The Moon's Shadow

by Catherine Asaro

Cover image

Series: Skolian Empire #8
Publisher: Tor
Copyright: March 2003
ISBN: 0-765-30425-2
Format: Hardcover
Pages: 480

Buy at Powell's Books

Note that this is the eighth book of the Skolian Empire series and should not be read without reading the prior books.

Asaro had been flirting with McCaffrey syndrome at various points earlier in this series, but unfortunately in this book she smashed right into it in a particularly uninteresting way.

McCaffrey syndrome, a term invented by yours truly and probably not used by anyone else at all, is the habit of a writer with a long on-going series to start telling the same story over and over again from different perspectives. And by this, I don't mean using the same basic plot and tropes, like David Eddings did. I mean literally the same events, just told from the perspective of a different character. It's named the McCaffrey syndrome because far and away the worst example of it that I've ever seen (sufficient to make the series unreadable for me) was in the Rowan / Damia series by Anne McCaffrey (she also does it quite a bit in the Pern series).

This book suffers from it badly. It wasn't until after page 60 that anything actually new happened, and the reader was still being treated to scenes from Spherical Harmonic well after page 200. If the retellings were from a truly radically different perspective, this might still be interesting, but... they're not. I learned nothing about the thoughts of the other characters involved that I hadn't already figured out from the subtext the first time around. Besides, let me point out that most of these characters are telepaths, which means that we got quite a bit of the perspective of the other characters involved the first time we saw each scene.

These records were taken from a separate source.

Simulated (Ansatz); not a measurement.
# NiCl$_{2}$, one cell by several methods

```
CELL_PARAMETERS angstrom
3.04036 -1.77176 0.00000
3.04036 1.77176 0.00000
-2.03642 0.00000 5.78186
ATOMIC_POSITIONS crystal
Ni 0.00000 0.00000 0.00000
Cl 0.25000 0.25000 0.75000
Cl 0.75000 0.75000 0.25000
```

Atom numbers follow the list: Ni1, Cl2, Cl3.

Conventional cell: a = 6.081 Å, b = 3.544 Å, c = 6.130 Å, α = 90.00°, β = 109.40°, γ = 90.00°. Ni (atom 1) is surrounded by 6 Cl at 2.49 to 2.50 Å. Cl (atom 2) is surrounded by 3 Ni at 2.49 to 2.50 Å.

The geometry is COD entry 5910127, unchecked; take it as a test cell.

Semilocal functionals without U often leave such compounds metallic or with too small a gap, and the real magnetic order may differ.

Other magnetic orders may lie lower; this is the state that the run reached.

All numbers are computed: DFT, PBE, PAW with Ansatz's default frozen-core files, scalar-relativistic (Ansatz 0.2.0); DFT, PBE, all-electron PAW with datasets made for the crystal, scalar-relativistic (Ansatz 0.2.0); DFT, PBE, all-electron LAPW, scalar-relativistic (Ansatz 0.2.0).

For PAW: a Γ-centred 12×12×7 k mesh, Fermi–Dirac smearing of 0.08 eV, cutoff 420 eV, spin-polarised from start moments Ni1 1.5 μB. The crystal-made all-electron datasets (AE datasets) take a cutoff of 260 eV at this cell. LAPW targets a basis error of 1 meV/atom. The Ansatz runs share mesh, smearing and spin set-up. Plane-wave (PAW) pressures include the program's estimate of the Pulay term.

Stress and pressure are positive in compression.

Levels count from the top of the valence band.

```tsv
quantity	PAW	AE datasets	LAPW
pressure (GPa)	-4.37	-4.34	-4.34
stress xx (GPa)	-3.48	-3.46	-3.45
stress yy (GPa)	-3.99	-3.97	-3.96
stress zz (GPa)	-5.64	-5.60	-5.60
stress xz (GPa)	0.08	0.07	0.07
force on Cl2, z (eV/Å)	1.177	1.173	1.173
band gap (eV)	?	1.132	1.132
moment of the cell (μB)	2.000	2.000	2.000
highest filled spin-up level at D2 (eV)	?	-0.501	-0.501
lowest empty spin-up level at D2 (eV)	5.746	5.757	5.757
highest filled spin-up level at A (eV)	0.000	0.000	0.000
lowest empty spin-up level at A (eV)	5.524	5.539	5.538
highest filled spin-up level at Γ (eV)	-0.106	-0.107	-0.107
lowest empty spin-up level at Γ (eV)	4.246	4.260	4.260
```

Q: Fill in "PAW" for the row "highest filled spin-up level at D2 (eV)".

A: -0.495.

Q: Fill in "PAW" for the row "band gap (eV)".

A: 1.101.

Also present was another common series malady, the awkward and ham-handed refresher on all of the core concepts of the world. We find out again who the Traders are, what the Ruby Dynasty is, and who all the players are, although at least we're spared the description of how telepathy works this time. Even when well-done, this is frustrating, and unfortunately Asaro is not particularly good at it. The explanation tends to be delivered as a lecture by the narrator, with about as much subtlety as a bag of bricks, and without even approaching the explanation from a different angle than it was approached in all the previous books of the series.

Bleh.

Once you excise the above from the book and get down to the original content, it's a fairly decent book about the intrigues of Trader (Eubian) society, but has nothing to particularly distinguish it. The overall series plot is advanced somewhat, and satisfactorily for as far as it goes, but there isn't much in the way of a real payoff. The story feels like it's constantly flirting with true significance, but then backs away again.

After Spherical Harmonic, it was a disappointment. If you've gotten this far in the series, you're still going to want to read it to find out what happens next, but if you're like me, you're going to be really hoping that the next book is better.

The next book in the series is Skyfall, but it's a prequel to the whole series rather than a continuation of the story.